Most mornings, somewhere between my deepest REM sleep and early consciousness, my cat, Halo, jumps up on the bed, and then settles onto my chest. She kicks in her soft purr motor.
She wants to be fed. It's how she brings me out of my best sleep of the night and into reality.
Or near reality.
Because apparently, the other morning when she was on my chest, I started petting her. And talking to her.
"Awww, how are you Debbie?" I said. "Awwww, Debbie, are you a good girl? You want some food? Awww, Debbie..."
I'm in bed-head consciousness. I know there's a 15-pound cat on my chest. It doesn't quite filter that I'm calling her Debbie. Yet.
"Who's Debbie?" asked my wife, wide awake at 3:45 in the morning.
Well, that woke me up. This is how I found out I was talking in my sleep.
OK, OK. Time to give you some deep background here.
Yes, there once was a Debbie in my life. But that was 43 years ago. She was the girl I was dating at the time. I thought I was in love. I thought we might get married. We even looked at rings. I think she liked the diamond that looked like a heart, although it might have been pear shaped. I can't remember. Maybe it'll come to me in a dream some night.
Anyway, the relationship never panned out. She ended it. She's the reason why I left Pennsylvania with a broken heart. She's the reason I'm in North Carolina.
But why was I calling my cat Debbie 40 years later?

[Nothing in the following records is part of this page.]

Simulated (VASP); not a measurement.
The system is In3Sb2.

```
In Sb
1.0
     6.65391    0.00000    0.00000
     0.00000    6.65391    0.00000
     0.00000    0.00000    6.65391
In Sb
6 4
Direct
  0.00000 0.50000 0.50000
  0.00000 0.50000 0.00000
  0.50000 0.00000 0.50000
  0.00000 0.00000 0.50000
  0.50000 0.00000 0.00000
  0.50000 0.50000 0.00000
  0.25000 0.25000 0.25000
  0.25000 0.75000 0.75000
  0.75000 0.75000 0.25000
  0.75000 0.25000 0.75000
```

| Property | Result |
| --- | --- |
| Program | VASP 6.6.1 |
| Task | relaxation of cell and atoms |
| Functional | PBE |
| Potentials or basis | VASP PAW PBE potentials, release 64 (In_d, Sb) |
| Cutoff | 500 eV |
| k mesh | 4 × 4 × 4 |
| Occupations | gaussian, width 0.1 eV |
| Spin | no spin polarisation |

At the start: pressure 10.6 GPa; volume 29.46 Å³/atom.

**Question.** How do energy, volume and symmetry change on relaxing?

I don't know. Maybe it's how the subliminal mind of a 67-year-old male works when in sleep mode, and a long suppressed Debbie finally bubbled to the surface, like swamp gas. I don't know.
Kim said that she didn't wake me because she wanted to hear more, but apparently, my conversation with Halo/Debbie ended when I offered Halo/Debbie cat food for breakfast. So there are no ghosts in my closet.
Conversely, I keep hoping to catch Kim in mid-dream some night, but all she does is snore.